Volodymyr (Vol) Berezhniy, a speaker at the Battery & Critical Materials Summit and a Ukraine-born entrepreneur based in the U.S., co-authored an article with Tomasz Nadrowski titled ‘Mineral Wars Are Becoming Motor Wars,’ published by RealClearDefense on February 27, 2026. The article explains why scaling drones and robotics depends on the motor stack - including permanent magnets - and why allied, auditable supply chains matter.
According to Nadrowski and Berezhniy, the emerging strategic edge increasingly depends on which nations can manufacture, certify, and scale the motors and actuators embedded in drones and robotic systems. They contend that the world is shifting away from what they describe as “mineral wars” toward “motor wars.” In their view, power is no longer determined primarily by which country possesses mineral resources, but by which country can produce certified motor systems for drones and robotics at scale.
The Hidden Bottleneck in Modern Conflict
The authors note that drones have already transformed the nature of warfare, while robotics has reshaped industries ranging from manufacturing and agriculture to construction and security. However, they argue that both sectors share a common constraint: the production of small, high-reliability motors and actuators.
As described in the analysis, manufacturing these motors requires a sophisticated industrial stack, including motor-grade metals, permanent magnets, copper wiring, bearings, control systems, precision machining, adhesives, and heat treatment processes. The authors state that disruptions in this midstream supply chain can halt final system production.

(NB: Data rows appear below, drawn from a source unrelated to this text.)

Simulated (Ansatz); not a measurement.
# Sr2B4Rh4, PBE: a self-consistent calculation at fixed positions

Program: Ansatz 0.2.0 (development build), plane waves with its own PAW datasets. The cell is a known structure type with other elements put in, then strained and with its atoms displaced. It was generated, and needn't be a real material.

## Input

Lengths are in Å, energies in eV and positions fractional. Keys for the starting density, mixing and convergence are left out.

Permanent magnets are specifically emphasized with regard to the issue of a bottleneck. It is worth noting that the debate on the issue is focused on the extraction and processing of rare earth minerals. However, Nadrowski and Berezhniy argue that the problem actually lies further downstream with the manufacture of the permanent magnet itself. As the permanent magnet supply is tightened, the output of the motors is reduced. This has a direct impact on the manufacture of drones and robotics.
According to the authors, the problem with the supply chain is not fully addressed by the debate on the raw materials. It is suggested that the key factor with regard to the industrial supply chain is whether the entire supply chain can be traced, audited, and scaled.
The Limits of National Self-Sufficiency
The article recognizes that the United States, Europe, and Japan have all taken initiatives to build their domestic industrial base. Nevertheless, the authors of the article argue that a full motor stack supply chain build-out will necessitate a lot of investment in infrastructure, training, qualification, and compliance.
The demand for drones and robotics is still on the rise.
According to the analysis, constructing the full motor-stack supply chain within a single country in a short timeframe is unlikely to be feasible. As an alternative, the authors propose an allied production model in which manufacturing is distributed across trusted economies while maintaining shared compliance standards. They distinguish this approach from conventional outsourcing models that prioritize economies of scale and cost reduction.
A Four-Node Allied Model
Nadrowski and Berezhniy outline a framework involving four interconnected regions:
- Ukraine, positioned as a hub for engineering, rapid learning cycles, field feedback, and training.
- Europe — particularly Central, Eastern, and Northern regions — as compliant production centers.
- The United States, providing capital, procurement demand, standards enforcement, and quality systems.
- Japan and Taiwan, contributing strategic investment discipline and downstream manufacturing demand.
The authors state that the objective is not to relocate talent or weaken domestic industrial foundations. Rather, they describe a concept of “brain circulation,” whereby engineering and training capabilities remain anchored in their countries of origin while compliant production capacity expands across allied jurisdictions.
In their view, structurally distributing industrial output would reduce single-point-of-failure risks, increase system resilience, and prevent the re-emergence of concentrated industrial power that could create renewed strategic dependence.
Policy Prescriptions for the Motor Stack
The article calls for targeted policy measures focused on the component level rather than solely on upstream materials. The authors’ recommendations include:
- Defining and enforcing “trusted motor stack” standards that require traceability, supplier certification, and cross-border audit mechanisms.
- Establishing fast-track qualification pathways for compliant allied suppliers to reduce redundant procurement barriers.
- Using multi-year procurement commitments to provide demand certainty and unlock financing for mid-chain components.
- Directing public and blended finance toward tooling, workforce training, and quality assurance labs, with progress measured by qualified output rather than announced capacity.
According to the authors, predictable demand and enforceable standards are essential to attract capital into industrial capacity expansion.
Industrial Power as Strategic Leverage
Overall, the article concludes that the nature of the strategic competition that will take place in the next decade will no longer depend on the availability of the reserves, but on the ability to turn the input into certified and high reliability motors and actuators. Nadrowski and Berezhniy conclude that the weakness that exists within the current defense and industrial ecosystems is not the upstream, but the midstream manufacturing process, focusing on the magnets, precision parts, and quality-assured motor subassemblies.
Given the increasing use of drones and robots, the article concludes that the stack motor could become a structural choke point that shapes the production schedules, operational readiness, and technological competitiveness.
The article concludes that the future source of industrial power will depend on the allied manufacturing base, which will include capital, engineering, compliant production, and demand. In the article, the paradigm shifts from the resource model to the standardized manufacturing model. Alliances that can operationalize the compliant motor supply chains may enjoy greater stability and reduced vulnerability to chokepoints.